Back in 2015 it was decided that we should create and apply tags for a bunch of functional groups. See: Should we create tags for common functional groups?
I'll be upfront about what I think: after ~2 years of having this system, I've decided I don't actually like it. Reasons:
Reactions involving multiple functional groups will easily break the five-tag limit. This is trivial, but it provided the original motivation for me to post this.
Tags are intended to connect experts with questions they can answer (source: help centre). Being an expert in the chemistry of a functional group seems implausible to me.
A functional group tag invariably ends up being applied on many questions which are fundamentally unrelated.
It's not fair for me to criticise without suggesting an alternative, so I'd suggest to use class of reactions. Many organic texts already adopt such a classification, so there is ample precedence. Two examples I like are Clayden 2ed (TOC) and Carey/Sundberg 5ed (part A TOC, part B TOC), and I could envision adopting these (with slight modification). I personally think that this addresses the three problems above in a much better fashion.
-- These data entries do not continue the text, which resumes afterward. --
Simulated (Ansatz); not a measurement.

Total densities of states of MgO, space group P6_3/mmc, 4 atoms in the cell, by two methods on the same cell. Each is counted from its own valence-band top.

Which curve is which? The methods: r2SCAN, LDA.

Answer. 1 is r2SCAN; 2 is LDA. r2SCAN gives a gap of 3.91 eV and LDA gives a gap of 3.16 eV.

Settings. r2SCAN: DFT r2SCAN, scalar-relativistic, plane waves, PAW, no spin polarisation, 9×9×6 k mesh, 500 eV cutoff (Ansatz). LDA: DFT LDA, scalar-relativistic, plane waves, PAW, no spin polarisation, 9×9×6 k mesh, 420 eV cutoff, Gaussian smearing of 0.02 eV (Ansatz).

I'll give one example of why I think functional group tagging is bad. I could write more, but I think one is sufficient to put the point across. Consider our current tag halides.
- I don't think I've seen anybody who claims to be an expert on halides (both inorganic and organic, mind you).
- I don't think I've seen any books exclusively on halides.
- Even if we restrict it to organic chemistry, halides have multiple modes of reactivity: substitution/elimination, Pd cross-coupling, lithium-halogen exchange, ...
- Fundamentally these are not conceptually related to each other and it is hard to imagine that anybody would be interested in all of these at the same time.
- Hence, the tag halides is not successful in linking people to content that they are interested in. From a student's point of view, he is not keen on learning all reactions of halides at one go; the same can be said of the expert, who is not keen on reading through a mishmash of questions.
- Instead, I'd propose having one tag for substitution+elimination (as these two processes often compete with one another) and one tag for cross-couplings. Lithium-halogen exchange can probably be covered under organometallic chem.
n.b. I wouldn't necessarily want to scrap all of them, though. For example, I think that heterocyclic-compounds should be retained, since heterocyclic chemistry is traditionally taught as a subfield of organic chemistry, and it does not have the problems described above for halides. However, I would prefer renaming it to heterocyclic-chemistry to reflect the overall philosophy.